Yesterday started great, but ended with a big headache. Still, as days go, it was a really good one.
What I want to focus on today is why "I knew you could do it!" can feel like the opposite of an "attaboy!"
On the one hand, it's nice that people have confidence in you. On the other hand, if everything you undertake is a 'done deal', then there's no sense of accomplishment. I think that this is what people tend to overlook when they say: "I knew all along there was nothing to worry about - you were just being ridiculous to worry so much!"

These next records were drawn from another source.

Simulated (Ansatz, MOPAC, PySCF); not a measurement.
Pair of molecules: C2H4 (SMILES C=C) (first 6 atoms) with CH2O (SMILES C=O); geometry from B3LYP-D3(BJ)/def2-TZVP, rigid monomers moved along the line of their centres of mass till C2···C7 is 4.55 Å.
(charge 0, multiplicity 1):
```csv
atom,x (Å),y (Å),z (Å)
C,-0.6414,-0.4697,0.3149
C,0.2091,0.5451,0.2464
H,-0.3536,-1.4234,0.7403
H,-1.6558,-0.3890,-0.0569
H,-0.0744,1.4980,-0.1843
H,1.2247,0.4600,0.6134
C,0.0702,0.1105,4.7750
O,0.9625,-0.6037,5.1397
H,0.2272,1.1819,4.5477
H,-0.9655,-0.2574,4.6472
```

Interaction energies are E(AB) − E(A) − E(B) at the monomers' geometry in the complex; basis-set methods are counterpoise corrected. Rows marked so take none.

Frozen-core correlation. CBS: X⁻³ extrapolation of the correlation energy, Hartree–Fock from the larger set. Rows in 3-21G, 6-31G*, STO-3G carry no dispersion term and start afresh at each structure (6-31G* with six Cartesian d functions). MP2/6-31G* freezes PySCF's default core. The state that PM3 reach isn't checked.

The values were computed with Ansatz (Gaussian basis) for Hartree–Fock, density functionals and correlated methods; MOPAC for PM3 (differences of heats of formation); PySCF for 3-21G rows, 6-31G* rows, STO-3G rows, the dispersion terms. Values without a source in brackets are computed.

I'm not a worrier by nature. But this doctorate was - and is - no 'done deal', and I kind of resent the implication that it was/is. Even as I can also recognize that the people who so imply, probably do so under the [false] impression that they are thereby building my self-esteem by stating their supreme confidence in my abilities. It's a delicate balance. Confidence in the outcome, but still preserving the real challenge presented and the real precariousness of success! If success is a given, how can there be a real challenge?
I see that we're back to conflict, and the need for conflict in any compelling story. The trick is to somehow preserve the "I had no doubt" while at the same time being able to experience all hope fade.
Which leads me right back to the question of "faith".
I think I mentioned yesterday that we've been reading the book of Hebrews - chapter 11.
What is faith? It is the confident assurance that what we hope for is going to happen. It is the evidence of things we cannot yet see. . . . [keeping our] eyes on the one who is invisible.
Funny, because elsewhere it says that "without faith, it is impossible to please God", and I think that this is part of the same question I'm struggling with. Just maybe the other side of the coin. God wants us to have confidence in him, in spite of the real adversities; I'd like acknowledgment of the real adversities I've faced, in spite of my family's confidence in me.
[and OK, just so you know, it's my mother we're talking about here. As far as she's concerned, there was never any question at all about my ability to do this - her only question is why I've been dawdling so much, getting it finished.]
Like I said, it's a delicate balance. I could be facing the other side of the coin, the "I don't know why you even try, you'll never succeed!" Which reminds me of a favorite C.S. Lewis quote, to the effect that we are like the drunk man who climbed on a horse and fell off one side, and then climbed back on only to fall off on the other side. . . . There's plenty of room for error on either side of this narrow path!